On Insanity, enemy shields regenerate irritatingly fast, so using GSB to pop off a couple more shots with the Carnifex is really convenient compared to ducking down and waiting for your shields to come back up.
Now compare that to the Adept, where they have Warp to take down shields but nothing great to take down armor. Admittedly I never finished the whole game as an Adept, but it seems mandatory to bring somebody with armor-breaking powers as an Adept, which isn't the case for the other classes.
...the first part is just kind of incomprehensible to me. Shields are an annoying problem - for non-standard enemies like Blue Suns Centurions or Eclipse Engineers, who actually do regen them - but why would you fix that with post-AR shots (when shields are usually the first thing to go, and don't take all that long to kill, either) from the
Carnifex, of all things (no modifier against shields, takes awhile to pull out, generally requires a pause to do so) instead of just letting your squaddies do the work for you with Overload/Drain and Squad Disruptor Ammo?

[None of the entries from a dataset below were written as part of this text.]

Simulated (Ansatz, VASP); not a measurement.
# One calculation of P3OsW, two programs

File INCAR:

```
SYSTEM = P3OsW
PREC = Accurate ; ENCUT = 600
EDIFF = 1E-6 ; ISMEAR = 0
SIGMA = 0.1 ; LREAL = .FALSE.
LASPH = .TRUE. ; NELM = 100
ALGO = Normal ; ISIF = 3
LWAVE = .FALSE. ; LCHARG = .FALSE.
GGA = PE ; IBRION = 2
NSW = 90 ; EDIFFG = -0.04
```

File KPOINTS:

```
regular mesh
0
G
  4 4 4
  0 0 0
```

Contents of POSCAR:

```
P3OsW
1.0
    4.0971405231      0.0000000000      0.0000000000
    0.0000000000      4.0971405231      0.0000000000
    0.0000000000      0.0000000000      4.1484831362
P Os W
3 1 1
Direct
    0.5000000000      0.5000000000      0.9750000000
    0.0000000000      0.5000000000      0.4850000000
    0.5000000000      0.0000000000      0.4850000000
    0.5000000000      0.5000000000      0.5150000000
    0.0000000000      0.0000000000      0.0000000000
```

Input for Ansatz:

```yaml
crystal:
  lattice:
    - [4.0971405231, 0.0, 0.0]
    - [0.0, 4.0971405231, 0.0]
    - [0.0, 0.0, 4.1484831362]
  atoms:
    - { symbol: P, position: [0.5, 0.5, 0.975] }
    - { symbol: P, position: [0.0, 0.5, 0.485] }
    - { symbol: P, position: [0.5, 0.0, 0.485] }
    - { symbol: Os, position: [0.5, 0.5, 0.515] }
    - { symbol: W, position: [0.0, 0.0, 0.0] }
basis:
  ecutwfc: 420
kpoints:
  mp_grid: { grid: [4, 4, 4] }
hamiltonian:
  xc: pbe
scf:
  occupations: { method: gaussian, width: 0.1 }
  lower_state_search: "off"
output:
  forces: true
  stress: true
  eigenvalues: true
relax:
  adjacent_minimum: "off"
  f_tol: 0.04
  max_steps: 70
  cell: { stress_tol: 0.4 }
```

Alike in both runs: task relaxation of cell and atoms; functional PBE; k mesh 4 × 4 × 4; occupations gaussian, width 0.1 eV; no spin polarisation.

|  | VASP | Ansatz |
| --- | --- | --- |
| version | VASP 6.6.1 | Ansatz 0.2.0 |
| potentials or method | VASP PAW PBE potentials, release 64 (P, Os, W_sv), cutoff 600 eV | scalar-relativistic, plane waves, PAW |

As an Adept, you got it backwards: Adepts have no dedicated powers to eliminate shields, but a very good one for killing barriers and armor (Warp). For shields, they have the obvious solution of their own SMGs, which get modifiers against shields (unlike most Soldier weapons; ARs get a small modifier against shields, but only on the GPR is it significant; no weapon gets a modifier against shields like the Tempest does) or taking a bonus power like Drain that clears that sole weakness. And, of course, the option of taking along a squadmate - certainly limiting to an extent, but hardly crippling when most squadmate tactics on Insanity are designed to get them to do most of the work of killing shields for you. Finally, as I emphasized above, shields are not an enemy's biggest bar like health is - they're not even close to being on a par. Health is still the most important thing you have to deal with on any enemy, and the Adept possesses an unusual number of options for this. This is where the Adept gets unbalanced. Adepts may not be able to
directly bludgeon their way through shields in their capacity as a caster, but their crowd-control options are unsurpassed (a key benefit in and of themselves) and leave an excellent window for dealing with shields
indirectly, because crowd-control isn't bothered by modifiers against protection. This opens you up to the wonderful world of Warp bombs. Adepts' crowd-control hasn't really been changed that much from the first game - overpoweringly awesome, and BioWare even gave them the extra benefit of the Warp bomb, which is just
sick - but did everybody the favor of removing the Adept's ability to hit anybody and everybody with biotics, regardless of protection, that so unbalanced the class in the first game.
LightSpectra said:
She may be useful, but that should never be a reason for paying for DLC. Her mission is only about an hour long, and that doesn't justify the price tag in my opinion.
I don't see why
loads of extra content in the rest of the game should not be a reason for paying for DLC, any more than
you get an excellent new weapon (the Locust in this case, which revolutionizes all non-Soldier classes) or
getting a highly useful squadmate should not. All reasons certainly sufficed in my case. At any rate, YMMV.